In many cases, a human expert might read a book and make a decision on the grade (i.e., year in school) for which they think the book is most appropriate. But an algorithm could likely figure that out too!
So what sorts of traits are characteristic of higher reading levels? Well, longer words probably correlate with higher reading levels. Likewise, longer sentences probably correlate with higher reading levels, too.
A number of “readability tests” have been developed over the years that define formulas for computing the reading level of a text. One such readability test is the Coleman-Liau index. The Coleman-Liau index of a text is designed to output that (U.S.) grade level that is needed to understand some text. The formula is
index = 0.0588 * L - 0.296 * S - 15.8 where L is the average number of letters per 100 words in the text, and S is the average number of sentences per 100 words in the text.

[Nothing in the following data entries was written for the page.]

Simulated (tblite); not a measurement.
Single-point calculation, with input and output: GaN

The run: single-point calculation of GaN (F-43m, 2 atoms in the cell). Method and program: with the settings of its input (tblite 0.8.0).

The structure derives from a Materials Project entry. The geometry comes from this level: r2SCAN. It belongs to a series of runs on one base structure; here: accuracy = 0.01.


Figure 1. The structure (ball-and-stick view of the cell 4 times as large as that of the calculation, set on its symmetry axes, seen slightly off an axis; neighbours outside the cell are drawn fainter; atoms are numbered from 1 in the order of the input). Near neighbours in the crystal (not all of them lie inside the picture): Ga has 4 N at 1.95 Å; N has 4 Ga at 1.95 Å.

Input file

So I developed a program called readability that takes a text and determines its reading level. For example, if user types in a line of text from Dr. Seuss, the program should behave as follows:
$ ./readability Text: Congratulations! Today is your day. You're off to Great Places! You're off and away! Grade 3
The text the user inputted has 65 letters, 4 sentences, and 14 words. 65 letters per 14 words is an average of about 464.29 letters per 100 words (because 65 / 14 * 100 = 464.29). And 4 sentences per 14 words is an average of about 28.57 sentences per 100 words (because 4 / 14 * 100 = 28.57). Plugged into the Coleman-Liau formula, and rounded to the nearest integer, we get an answer of 3 (because 0.0588 * 464.29 - 0.296 * 28.57 - 15.8 = 3): so this passage is at a third-grade reading level.